Saturday, November 26, 2016

Characteristics of a solutions provider

Manufacturers globally are looking for ways of improving their profitability by transforming their offering towards services and solutions. What is crucial in this transformation is to clarify the definition of a solution. It does not equal products and services. Rather, a solution is an answer to a specified customer need. Example: improving energy efficiency. Improving availability of an installation for increased running hours. Reducing use of fuel in transportation.

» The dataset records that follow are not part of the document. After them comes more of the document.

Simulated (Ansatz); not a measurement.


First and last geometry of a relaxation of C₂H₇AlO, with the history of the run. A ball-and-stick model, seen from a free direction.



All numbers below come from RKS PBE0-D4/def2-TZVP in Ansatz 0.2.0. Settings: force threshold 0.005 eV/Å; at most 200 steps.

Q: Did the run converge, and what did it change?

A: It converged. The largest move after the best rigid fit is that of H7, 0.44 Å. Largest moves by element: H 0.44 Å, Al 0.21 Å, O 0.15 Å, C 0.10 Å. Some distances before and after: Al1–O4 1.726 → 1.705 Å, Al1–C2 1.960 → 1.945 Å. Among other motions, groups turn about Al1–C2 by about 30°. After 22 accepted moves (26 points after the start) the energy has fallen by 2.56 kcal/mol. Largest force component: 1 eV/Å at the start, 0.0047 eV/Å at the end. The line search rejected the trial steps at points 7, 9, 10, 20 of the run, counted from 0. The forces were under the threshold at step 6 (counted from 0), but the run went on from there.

A change towards an integrated solutions provider requires a wider scope of competences, such as customer business understanding, technology knowledge, auditing, consulting, communications and supply management or partnering. A study by Windahl, Andersson, Berggren and Nehler on “Manufacturing firms and integrated solutions: characteristics and implications” by European Journal of Innovation Management vol 7 iss 3 pp. 218-228 indicates that intelligent technology enables a continuous optimisation of customer operations. Developing services to complement the installed base requires fewer assets, is often counter cyclical and can provide higher margins.
Characteristic in a change process away from hardware or capital intense production is focusing more on customer process throughout the customer journey, including both business planning and operations. Some models may include even possibility for customers to operate equipment or installation without owning, maintaining or operating it.
Within the transformation, a key success factor is to plan how to build the capabilities supporting the customer performance. According to Windahl, Andersson, Berggren and Nehler, some key factors are: pricing models, generating new performance indicators against the traditional manufacturing set-up, increased risk taking and changing the relationship with customers and partners, including increased customer interaction and co-production. In their competence development model, they see a difference of “shaping the market” and a “interacting” as a strategic orientation. Listed key competences of an integrated solutions provider include technical and application competence, systems integration competence, partnering competence, as well as market / business and consulting competence.
It is no wonder companies are currently investing in advanced customer understanding models, CRM systems and continuous sales competence development. All gears towards collecting a flow of information from customers. Not only related to customer business and their needs, but increasingly into customer operational profiles, use data and related analytics. Providing integrated solutions is building a consistent business model with a customer, the solutions provider being an integral part of customers operations on a daily basis.
Not all customers are into ways of risk reduction and differentiating their services to their own customers. Thus a manufacturing company need to consider - and decide - the level of transformation they aim at, how much to build on existing manufacturing capabilities, how much to invest in building service and solutions capabilities – and to which customers to focus on. One way is to separate manufacturing altogether and build a new approach for customer focused solutions business with new metrics, culture and incentives.